I have a code snippet that will read a Json array of the file path and then union the output and gives me two different tables. So I want to create two different createOrReplaceview(name) for those two tables and the name will be available in json array like below:
{
"source": [
{
"name": "testPersons",
"data": [
"E:\\dataset\\2020-05-01\\",
"E:\\dataset\\2020-05-02\\"
],
"type": "json"
},
{
"name": "testPets",
"data": [
"E:\\dataset\\2020-05-01\\078\\",
"E:\\dataset\\2020-05-02\\078\\"
],
"type": "json"
}
]
}
My output:
testPersons
+---+------+
|name |age|
+---+------+
|John |24 |
|Cammy |20 |
|Britto|30 |
|George|23 |
|Mikle |15 |
+---+------+
testPets
+---+------+
|name |age|
+---+------+
|piku |2 |
|jimmy |3 |
|rapido|1 |
+---+------+
Above is my Output and Json array my code iterate through each array and read the data section and read the data.

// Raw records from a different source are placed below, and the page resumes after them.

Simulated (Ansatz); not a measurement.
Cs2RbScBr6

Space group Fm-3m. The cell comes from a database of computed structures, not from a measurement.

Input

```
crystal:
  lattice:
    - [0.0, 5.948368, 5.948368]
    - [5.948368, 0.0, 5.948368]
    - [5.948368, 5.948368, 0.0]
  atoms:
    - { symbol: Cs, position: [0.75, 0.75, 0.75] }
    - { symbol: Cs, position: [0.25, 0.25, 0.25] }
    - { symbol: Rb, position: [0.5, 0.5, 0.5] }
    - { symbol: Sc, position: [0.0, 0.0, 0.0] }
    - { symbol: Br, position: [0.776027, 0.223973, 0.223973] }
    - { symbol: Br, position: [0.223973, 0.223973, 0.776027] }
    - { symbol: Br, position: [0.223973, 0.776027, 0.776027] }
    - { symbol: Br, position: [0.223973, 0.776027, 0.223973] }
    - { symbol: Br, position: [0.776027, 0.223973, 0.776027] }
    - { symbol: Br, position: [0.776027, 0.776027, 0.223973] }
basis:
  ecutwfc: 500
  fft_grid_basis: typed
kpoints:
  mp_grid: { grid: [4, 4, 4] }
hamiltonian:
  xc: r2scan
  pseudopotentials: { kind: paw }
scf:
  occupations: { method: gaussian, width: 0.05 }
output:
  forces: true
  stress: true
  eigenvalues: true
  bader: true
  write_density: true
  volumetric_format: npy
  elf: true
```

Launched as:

But how to change my below code to create a temp view for each output table.
for example i want to create .createOrReplaceTempView(testPersons)
and .createOrReplaceTempView(testPets)
view name as per in Json array
if (dataArr(counter)("type").value.toString() == "json") {
val name = dataArr(counter)("name").value.toString()
val dataPath = dataArr(counter)("data").arr
val input = dataPath.map(item => {
val rdd = spark.sparkContext.wholeTextFiles(item.str).map(i => "[" + i._2.replaceAll("\\}.*\n{0,}.*\\{", "},{") + "]")
spark
.read
.schema(Schema.getSchema(name))
.option("multiLine", true)
.json(rdd)
})
val emptyDF = spark.createDataFrame(spark.sparkContext.emptyRDD[Row], Schema.getSchema(name))
val finalDF = input.foldLeft(emptyDF)((x, y) => x.union(y))
finalDF.show()
Expected output:
spark.sql("SELECT * FROM testPersons").show()
spark.sql("SELECT * FROM testPets").show()
It should give me the table for each one.